Living conditions for many people in the city are sub-optimal, with around 20% residing in slum dwellings. Asunción is also a city that is susceptible to flooding, which adds to the hardship. As with all South American countries, football is a distraction in Paraguay and given that the domestic game centres very much on the capital, the fervour is no higher than in Asunción.

Given the number of clubs in the city – nine of the 12-team Primera division – there’s no shortage of high octane local derbies involving Cerro Porteño, Libertad, Olimpia and Nacional. The big one is the Super Clásico between Olimpia and Cerro Porteño, who come from the neighbourhoods of Jara and Barrio Obrero respectively. The intensity of this derby was traditionally built around class differences, Olimpia supposedly being the club of the elite while Cerro had a working class following. Although the lines are blurred these days, the Super Clásico can be violent at times and it is not unusual for a fatality to be linked to the game.

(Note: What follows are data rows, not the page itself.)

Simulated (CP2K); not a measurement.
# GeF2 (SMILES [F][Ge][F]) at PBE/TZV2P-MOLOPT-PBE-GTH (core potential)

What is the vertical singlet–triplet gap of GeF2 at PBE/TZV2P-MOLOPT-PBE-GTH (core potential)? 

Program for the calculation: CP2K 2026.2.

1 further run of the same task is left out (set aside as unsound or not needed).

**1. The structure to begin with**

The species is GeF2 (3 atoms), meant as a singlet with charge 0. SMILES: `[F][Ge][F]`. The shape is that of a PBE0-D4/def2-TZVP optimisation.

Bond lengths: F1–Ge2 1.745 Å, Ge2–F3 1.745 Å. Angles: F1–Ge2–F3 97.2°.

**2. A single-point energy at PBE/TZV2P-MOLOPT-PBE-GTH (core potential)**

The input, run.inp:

Olimpia, who were founded in 1902, have a remarkable history in the Copa Libertadores. They have won the competition three times – 1979, 1990 and 2002 – and were runners-up in 2013. Given the strength of clubs from Argentina and Brazil, this is an impressive record. Olimpia have won no less than 46 championships in Paraguay. Olimpia might be the most popular club, but they are also one of the most unpopular, a familiar story in many countries. For many folk, you’re either pro Olimpia or you’re not.

Cerro Porteño have won 34 titles and have reached the last four of the Copa Libertadores six times. The club was formed in 1912, taking its name from a battle between Argentinian troops and the Paraguayan Army. They are known as Club del Pueblo, the people’s team, which may also owe something to the political situation at the time of their inauguration.

Nacional, like Cerro Porteño, are from the Obrero area, and were formed in 1904 by students from a public school. Not surprisingly, their nickname is La Academia. Their finest hour was reaching the Copa Libertadores final in 2014, which they lost to Argentina’s San Lorenzo. Libertad, champions 22 times, were also founded by scholars. Club Guaraní are based in Pinozá and are one of the oldest clubs in Paraguay. Interestingly, their yellow and black kit and crest are influenced by none other than Francis Drake, the English seaman and privateer whose contribution to British history is being reassessed. One of the most intriguing club names is Resistencia, who play in Ricardo Brugada, which is also known as La Chacarita, one of the poorest districts of the city.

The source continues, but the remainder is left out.